"Almost" continuous = continuous?

Question

Let $x_0\in[a,b]$ be fixed and let $f:[a,b]\to\mathbb R$ be a function with the following property: For every $\varepsilon>0$ there exists some $\delta>0$ and some set $U\subset[x_0-\delta,x_0+\delta]$, where $[x_0-\delta,x_0+\delta]\backslash U$ is of Lebesgue-measure zero, such that $|f(x)-f(x_0)|<\varepsilon$ for all $x\in U\cap[a,b]$.

Can we conclude that $f$ is continuous at $x_0$?

It is clear that $f$ cannot have a jump discontinuity at $x_0$. Is anything known about those functions? Any help or literature recommendation is highly appreciated. Thanks in advance!

EDIT: Thanks to @Mike Earnest for his comment: We cannot say that $f$ is continuous at $x_0$. For example, let $f:[0,1]\to\mathbb R$ be 1 for $x\in\{1,1/2,1/3,1/4,\ldots\}$ and 0 elsewhere. Then $f$ satisfies the property at $x_0=0$, but is clearly discontinuous there.
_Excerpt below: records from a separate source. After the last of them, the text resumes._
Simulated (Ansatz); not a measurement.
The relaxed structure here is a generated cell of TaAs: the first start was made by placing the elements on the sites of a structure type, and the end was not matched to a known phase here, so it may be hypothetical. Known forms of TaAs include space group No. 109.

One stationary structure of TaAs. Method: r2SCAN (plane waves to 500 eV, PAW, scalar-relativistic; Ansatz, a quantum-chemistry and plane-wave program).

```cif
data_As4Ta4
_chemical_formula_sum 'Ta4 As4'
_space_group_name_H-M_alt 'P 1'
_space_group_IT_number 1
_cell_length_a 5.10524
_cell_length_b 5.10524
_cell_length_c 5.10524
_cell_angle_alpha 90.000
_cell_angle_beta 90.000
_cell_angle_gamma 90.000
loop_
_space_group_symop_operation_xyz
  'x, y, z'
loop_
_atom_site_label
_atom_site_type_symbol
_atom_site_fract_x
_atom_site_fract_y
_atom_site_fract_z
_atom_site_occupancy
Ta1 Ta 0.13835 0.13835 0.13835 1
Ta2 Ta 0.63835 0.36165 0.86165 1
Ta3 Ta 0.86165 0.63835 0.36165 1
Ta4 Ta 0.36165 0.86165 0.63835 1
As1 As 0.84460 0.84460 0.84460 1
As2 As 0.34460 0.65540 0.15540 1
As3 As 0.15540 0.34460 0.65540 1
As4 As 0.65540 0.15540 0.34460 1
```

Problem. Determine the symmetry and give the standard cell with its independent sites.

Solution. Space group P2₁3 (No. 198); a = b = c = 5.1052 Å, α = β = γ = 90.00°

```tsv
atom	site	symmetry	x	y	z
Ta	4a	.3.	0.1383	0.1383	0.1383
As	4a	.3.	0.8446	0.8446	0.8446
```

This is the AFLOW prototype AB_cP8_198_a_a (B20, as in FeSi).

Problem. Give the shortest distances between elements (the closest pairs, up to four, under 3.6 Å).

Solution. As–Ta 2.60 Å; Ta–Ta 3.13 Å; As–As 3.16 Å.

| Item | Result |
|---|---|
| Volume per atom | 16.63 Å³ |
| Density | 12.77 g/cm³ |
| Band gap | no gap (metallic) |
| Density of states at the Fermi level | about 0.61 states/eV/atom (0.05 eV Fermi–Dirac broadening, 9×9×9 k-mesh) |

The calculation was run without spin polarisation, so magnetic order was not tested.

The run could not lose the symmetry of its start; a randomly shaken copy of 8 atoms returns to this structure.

What about functions that satisfy the property at every $x_0\in[a,b]$? Can they be discontinuous at some point of $[a,b]$?

Answer 1

Assuming that the property holds for each $x\in [a,b]$ as the "$x_0$", $f$ must be continuous. Let $x_0\in[a,b]$ be fixed, and let $(x_n)=(x_1,x_2,\ldots)$ be a sequence in $[a,b]$ converging to $x_0$. Let $\varepsilon>0$ be given, and for $n=0,1,\ldots$, let $\delta_n>0$ and $U_n\subseteq[x_n-\delta_n,x_n+\delta_n]$ be such that $[x_n-\delta_n,x_n+\delta_n]\setminus U_n$ has measure zero and $|f(x)-f(x_n)|<\varepsilon$ for all $x\in U_n\cap[a,b]$. Let $N\in\mathbb N$ be such that $n\geq N$ implies $|x_n-x_0|<\delta_0$. Then for all $n\geq N$, $[x_0-\delta_0,x_0+\delta_0]\cap [x_n-\delta_n,x_n+\delta_n]\cap[a,b]$ contains a nontrivial interval, in which $U_0\cap U_n\cap [a,b]$ has full measure, hence is nonempty. For $x$ in the latter intersection, $|f(x_0)-f(x_n)|\leq |f(x_0)-f(x)|+|f(x)-f(x_n)|<2\varepsilon$. Thus $\lim\limits_{n\to\infty}f(x_n)=f(x_0)$.